U.S. Census numbers in Minneapolis, for instance, put the proportion of commuters on bikes at just 4.1 percent, while the travel diaries put it at 9.2 percent. That's partly because the Census doesn't capture people who are part-time bicyclists.
"If you drove to work three times and week and biked two times a week, then you're counted as a driver in that," Schoner said.
The new data could have implications for policy discussions about building more transportation infrastructure dedicated to biking and walking, said Minneapolis bicycle and pedestrian coordinator Matthew Dyrdahl.
"Developing this standard way to count will be really helpful for people like me in public works to make more informed decisions based on how people are actually using the system, and for policy makers," Dyrdahl said.
Comparing data from the travel diaries collected a decade apart also shows an overall increase in the amount of non-motorized transportation in the region between 2001 and 2011.
Researchers found that the number of trips taken by bike in the metropolitan area increased by about 58 percent. Across the metro area, walking also saw a 44 percent increase.
The increase was even more stark in the core cities, with the proportion of bike trips in Minneapolis rising from 3.9 percent of all trips taken to 6 percent. St. Paul saw the number of bike trips almost double.
Although the study's most recent data was collected in 2011, the report's authors said other available data like city bike counts appears to confirm that the rates of bicyclists and walkers in the region continues to rise.
Bicycling mode share in Minneapolis is nearly triple that in St. Paul, and four to five times higher than rates in suburban and ring counties, according to the research.
Minneapolis' recent investments in bicycling and walking infrastructure, such as trails and bike boulevards, may be one reason that rates in the city appear to have been increasing at such a rate, said David Levinson, a University of Minnesota professor of transportation and principal investigator of the study.
"If you want to attract people who want to bicycle, putting the facilities in will attract them," Levinson said. "People who know they want to bicycle are more likely to live in Minneapolis than to move to the suburbs."
Although women who bicycle took as many trips as men who bicycle, the proportion of women who bicycle even in Minneapolis is about one-and-a-half times smaller than men. Even though Minneapolis leads the region in bicycle-friendly development, Levinson said the gender gap may be due to the fact that the infrastructure still isn't developed to the point where many people feel safe bicycling.
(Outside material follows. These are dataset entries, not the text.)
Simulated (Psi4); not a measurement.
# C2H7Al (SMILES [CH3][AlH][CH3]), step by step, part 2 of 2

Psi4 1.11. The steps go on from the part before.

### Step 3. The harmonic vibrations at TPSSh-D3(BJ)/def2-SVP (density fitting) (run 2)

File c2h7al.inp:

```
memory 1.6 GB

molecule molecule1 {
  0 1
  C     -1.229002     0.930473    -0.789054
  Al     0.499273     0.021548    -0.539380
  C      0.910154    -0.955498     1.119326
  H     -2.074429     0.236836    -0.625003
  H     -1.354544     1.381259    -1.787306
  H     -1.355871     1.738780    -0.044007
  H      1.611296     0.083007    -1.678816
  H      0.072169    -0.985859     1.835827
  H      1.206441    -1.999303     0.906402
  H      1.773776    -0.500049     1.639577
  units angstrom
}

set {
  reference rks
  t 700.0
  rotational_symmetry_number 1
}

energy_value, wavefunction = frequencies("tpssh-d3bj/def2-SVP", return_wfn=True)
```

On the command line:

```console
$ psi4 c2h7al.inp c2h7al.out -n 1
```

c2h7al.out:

"Right now we allocate road space for moving cars, we allocate road space for storing cars, but very few places are reallocating road space for moving bicycles," Levinson said. "Is moving bicycles more important than storing cars?
Both core cities have recently pushed forward extensive plans to develop more bicycle and pedestrian infrastructure.
Minneapolis announced a plan earlier this spring to add 35 miles of protected bikeways in the city by 2020, which could mean anything from off-street trails to bike lanes protected by a raised curb.
"The new wave of the bicycle and pedestrian planning is to make the healthy choice the easy choice," Dyrdahl said. "Making it easy to get to the grocery store, making it easy to get to work is important as opposed to only focusing on long-distance recreational trails."
The St. Paul City Council has approved an extensive bike plan for the city, although there is no timeline to implement it and the city has yet to identify a funding source for the full plan.
The University of Minnesota study is the second of a five-part series on transportation by the research team sponsored by the Minnesota Department of Transportation and the Metropolitan Council.